3. Timing sequence of ACARS messages: As pointed out in other posts, ACARS primary purpose is to provide maintenance data to Ground Crew. There is no particular urgency to providing maintenance data to the ground (as opposed to ASAP for fault information to the flight crew). As it is an inefficient use of processing power to provide data at a rate faster than it is needed, an aircraft system could be designed to schedule a task every couple of minutes to check the system's internal fault log to see if a maintenance message should be composed and sent to ACARS. So the sequence on messages generated by different systems could be quite random.
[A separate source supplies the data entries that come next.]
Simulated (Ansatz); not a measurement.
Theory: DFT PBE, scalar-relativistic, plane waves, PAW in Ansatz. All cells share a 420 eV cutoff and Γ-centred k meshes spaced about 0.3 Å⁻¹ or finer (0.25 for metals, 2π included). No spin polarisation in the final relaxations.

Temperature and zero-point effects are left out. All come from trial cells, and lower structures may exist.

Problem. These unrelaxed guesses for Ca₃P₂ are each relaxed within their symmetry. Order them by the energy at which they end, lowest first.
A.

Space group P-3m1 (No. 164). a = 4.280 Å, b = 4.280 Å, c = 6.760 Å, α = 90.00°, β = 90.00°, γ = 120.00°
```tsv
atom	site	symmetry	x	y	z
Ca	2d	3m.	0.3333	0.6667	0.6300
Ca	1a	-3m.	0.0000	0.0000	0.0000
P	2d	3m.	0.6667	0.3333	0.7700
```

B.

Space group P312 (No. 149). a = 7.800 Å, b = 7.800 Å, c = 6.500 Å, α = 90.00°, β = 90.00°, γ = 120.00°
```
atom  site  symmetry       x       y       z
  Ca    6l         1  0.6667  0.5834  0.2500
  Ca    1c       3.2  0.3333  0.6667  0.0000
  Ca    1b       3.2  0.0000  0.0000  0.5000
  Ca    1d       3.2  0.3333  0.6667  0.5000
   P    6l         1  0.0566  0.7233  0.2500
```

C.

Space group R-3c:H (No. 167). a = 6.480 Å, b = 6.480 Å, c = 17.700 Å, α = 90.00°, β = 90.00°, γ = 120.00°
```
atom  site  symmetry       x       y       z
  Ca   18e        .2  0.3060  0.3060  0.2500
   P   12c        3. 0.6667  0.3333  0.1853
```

4. Failures unlikely to be caused by lightning: It is unlikely that any of the ACARS failure messages were due to damage by lightning as it is likely that the system's vulnerable processing capability (CPU, RAM, etc.) would also have been affected to such an extent that the system would not be able to compose and send any messages to the ACARS. It is an important 'fact' that the reporting systems are still running; the failure they are reporting is unlikely to be due to lightning, power supply loss, fire or being shaken to destruction.
5. Setting fault detection levels: Avionic system designers are well aware of the difficulties in getting the right balance between 'nuisance false fault reports' and 'not detecting marginal faults'. The limits within the software that are used to flag a fault on sensor input values (max/min, rate of change, comparison) are based on the 'expected' range of values during aircraft operation; persistent input values that are outside the aircraft's operational limits should be considered as more likely to be an internal fault and hence flagged as such. A system that flags itself as failed and needing maintenance might in fact be working, it is just that what its sensors are telling it is 'unbelievable'!